Contract Monitoring Guide

This guide explains how to set up and use contract monitoring in floe.

Overview

Contract monitoring validates that data products meet their declared SLAs and schema agreements. The ContractMonitor service runs continuously, checking contracts at configurable intervals and emitting violations as OpenLineage events.

Prerequisites

floe with data contracts enabled
OpenLineage-compatible backend (Marquez, Atlan, etc.)
Optional: Prometheus for metrics

Quick Start

1. Define a Contract

Create datacontract.yaml alongside your data product:

apiVersion: v3.0.2
kind: DataContract
name: my-customers
version: 1.0.0

owner: data-team@example.com

models:
  customers:
    elements:
      customer_id:
        type: string
        primaryKey: true
      email:
        type: string
        format: email

slaProperties:
  freshness:
    value: "PT6H"
    element: updated_at
  availability:
    value: "99.9%"

2. Enable Monitoring in Platform Manifest

data_contracts:
  enforcement: alert_only
  monitoring:
    enabled: true
    mode: scheduled
    freshness:
      check_interval: 15m
    schema_drift:
      check_interval: 1h

3. Compile and Run

This is a planned data-team lifecycle example. In the current alpha, use the Customer 360 repo-local validation path for artifact evidence.

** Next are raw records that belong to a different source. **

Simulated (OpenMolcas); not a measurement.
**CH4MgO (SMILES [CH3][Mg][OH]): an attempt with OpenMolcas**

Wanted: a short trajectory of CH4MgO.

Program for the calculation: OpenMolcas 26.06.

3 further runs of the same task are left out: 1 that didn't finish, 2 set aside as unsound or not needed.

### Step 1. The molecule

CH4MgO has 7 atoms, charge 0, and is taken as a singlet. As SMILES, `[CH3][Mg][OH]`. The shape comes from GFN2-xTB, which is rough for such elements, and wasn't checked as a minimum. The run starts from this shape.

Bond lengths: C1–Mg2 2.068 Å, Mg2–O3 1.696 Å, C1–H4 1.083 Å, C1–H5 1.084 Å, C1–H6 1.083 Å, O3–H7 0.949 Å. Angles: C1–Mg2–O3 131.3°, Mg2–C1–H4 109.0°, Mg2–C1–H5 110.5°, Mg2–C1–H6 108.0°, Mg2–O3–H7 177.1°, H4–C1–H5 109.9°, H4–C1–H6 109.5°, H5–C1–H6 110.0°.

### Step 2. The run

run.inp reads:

floe compile  # planned target-state command
floe run      # planned target-state command

The ContractMonitor will automatically start and begin checking contracts.

Configuration

Monitoring Modes

Mode	Description	Use Case
`scheduled`	Fixed intervals	Production (default)
`continuous`	Event-driven	Real-time requirements
`on_demand`	Manual trigger only	Development/testing

Check Intervals

monitoring:
  freshness:
    check_interval: 15m    # Check freshness every 15 minutes
  schema_drift:
    check_interval: 1h     # Check schema every hour
  quality:
    check_interval: 6h     # Run quality checks every 6 hours
  availability:
    check_interval: 5m     # Check availability every 5 minutes

Enforcement Levels

Level	Behavior
`off`	No monitoring
`warn`	Log warnings only
`alert_only`	Emit OpenLineage FAIL events (default)
`block`	Block processing on violation

Monitoring Checks

Freshness Check

Verifies data is updated within the SLA window.

slaProperties:
  freshness:
    value: "PT6H"        # Max 6 hours since last update
    element: updated_at   # Column to check

How it works:

Query MAX(updated_at) from the data source
Calculate time since last update
Compare against SLA threshold
Emit violation if exceeded

Schema Drift Check

Detects when actual schema differs from contract.

Detected changes:

Removed columns (breaking)
Type changes (breaking)
New required columns (breaking)
New optional columns (info)
Nullability changes

Example violation:

{
  "violationType": "schema_drift",
  "message": "Breaking changes: [Removed column: email, Type change: id (int → string)]"
}

Availability Check

Verifies data source is accessible.

slaProperties:
  availability:
    value: "99.9%"

Quality Check

Runs quality rules defined in the contract.

slaProperties:
  quality:
    completeness: "99%"    # Non-null required fields
    uniqueness: "100%"     # Primary key uniqueness

Viewing Violations

OpenLineage Events

Violations are emitted as OpenLineage FAIL events:

{
  "eventType": "FAIL",
  "job": {
    "namespace": "floe",
    "name": "contract_check.my-customers"
  },
  "run": {
    "facets": {
      "contractViolation": {
        "contractName": "my-customers",
        "contractVersion": "1.0.0",
        "violationType": "freshness_violation",
        "severity": "warning",
        "message": "Data is 8 hours old, SLA is 6 hours"
      }
    }
  }
}

Prometheus Metrics

# Total violations by type
sum(floe_contract_violations_total) by (contract, type)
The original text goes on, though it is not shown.